Acceptance of science fiction into the mainstream of popular culture?is not to be desired. The genre would no longer be science fiction. Instead, it would be a marketer’s vision of what a particular set of demographics will spend their money on so long as certain labels are applied and certain buttons are pushed.?
That’s not to say that the trappings of popular culture aren’t desirable. Any author would love to have an enormous budget applied to selling their works. All authors would love to see their sales increased, their visibility raised, their advances with more zeros on the end, their royalties upped by several percentage points – but very few of them would want to have the decade’s old sensibilities of popculture applied to and placing limitations on their work.? Most would?(grudgingly) give up?higher rates in exchange for being able to write what they want to write, or would at least try to negotiate some kind of compromise – they’ll continue to write novels for the military-thriller, zombie-space pirate-werewolves, child-vampire-wizards, unicorns-mated-to-dragons series so long as the publisher will continue to buy non-series works. (But don’t forget to create five new cutsie characters for the next one cause we’ve got to support the plushie toy line with new releases in six months.)

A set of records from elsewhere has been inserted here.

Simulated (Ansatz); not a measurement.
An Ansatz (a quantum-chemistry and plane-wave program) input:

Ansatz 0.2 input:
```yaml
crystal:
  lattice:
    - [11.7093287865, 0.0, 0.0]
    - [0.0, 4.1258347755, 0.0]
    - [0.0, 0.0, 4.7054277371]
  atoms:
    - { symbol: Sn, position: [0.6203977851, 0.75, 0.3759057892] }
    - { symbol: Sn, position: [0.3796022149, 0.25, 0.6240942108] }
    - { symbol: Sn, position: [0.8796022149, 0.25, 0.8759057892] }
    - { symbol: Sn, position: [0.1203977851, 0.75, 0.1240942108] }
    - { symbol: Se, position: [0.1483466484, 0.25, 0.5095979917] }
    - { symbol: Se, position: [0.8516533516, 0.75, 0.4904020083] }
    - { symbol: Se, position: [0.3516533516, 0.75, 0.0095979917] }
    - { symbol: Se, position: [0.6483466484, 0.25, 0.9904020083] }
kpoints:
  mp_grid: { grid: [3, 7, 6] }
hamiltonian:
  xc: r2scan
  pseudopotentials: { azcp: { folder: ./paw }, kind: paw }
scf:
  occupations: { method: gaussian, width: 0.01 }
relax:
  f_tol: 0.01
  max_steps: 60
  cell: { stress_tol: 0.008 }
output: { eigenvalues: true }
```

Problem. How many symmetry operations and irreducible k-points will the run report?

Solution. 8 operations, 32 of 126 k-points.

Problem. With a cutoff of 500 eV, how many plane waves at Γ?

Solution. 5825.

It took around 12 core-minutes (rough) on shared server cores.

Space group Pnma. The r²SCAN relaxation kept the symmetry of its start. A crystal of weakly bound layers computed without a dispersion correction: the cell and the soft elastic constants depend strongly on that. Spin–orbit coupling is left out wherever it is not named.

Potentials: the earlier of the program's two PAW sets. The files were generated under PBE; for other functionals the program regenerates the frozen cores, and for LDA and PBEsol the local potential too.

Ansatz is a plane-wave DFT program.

Annalee is looking at this circumstance as if it were a bad thing and it’s really not. Science Fiction readers will continue to find the works by their favorite (and new-found) authors whether they’re on the shelves of Borders or not.? In fact, most of them (and I’m just guessing here) will even be able to find Stephenson’s new non-SF Science Fiction novel Anathem no matter what’s printed on the covers. A few unsuspecting souls will buy the marketing hype and pick up Anathem precisely because it is touted as non-SF science fiction and might even read a few chapters before demanding their money back based on false advertising claims.? Maybe even a few of them will say “gee, I really liked that non-SF science fiction novel, I wonder what other non-SF science fiction novels that Stephenson guy has written” and boy won’t they be surprised when they don’t find anything on the shelves at Borders marked ‘Non-SF Science Fiction’. And maybe, just maybe,?a few of those folks will shrug, sigh, realize that they liked Anathem enough and?give an SF novel a try.
So what if Borders wants to be stupid and cut themselves off from the entire ‘I liked that SF thing, maybe I’ll try some’ demographic. Book sales are becoming less and less about chain stores and more and more about self-promotion and social networking.? A friends’ “give it a try” is far more weighty than any artificial marketing niche.? Some authors will gain widespread popularity that transcends genre – and some of them will even be SF hacks.? That’s always been the case and always will be.? This time around though, those authors have blogs and social networks and watch what happens when they say ‘check out my author buddy’s new book’.
Newitz’s rant is a classical tempest in a teapot. There is no inimical conspiracy. Pop culture doesn’t want science fiction, it wants the LABEL (and already has it). Yay for the few authors who will benefit financially. So long as the genre itself remains (and it will despite all of the doom and gloom – there’s just too many of us “nerds at Comic-Con, the dorks at the comic book store, and the dweebs who wish Borders carried more scifi”, not to mention the?”troops of socially awkward people” for it to go anywhere soon.
That’s the beauty of an arts genre. Those of us who are in it know and recognize each other, what fits and what doesn’t and just don’t care about the labels.


21. Oct, 2008 








I found your blog on google and read a few of your other posts. I just added you to my Google News Reader. Keep up the good work. Look forward to reading more from you in the future.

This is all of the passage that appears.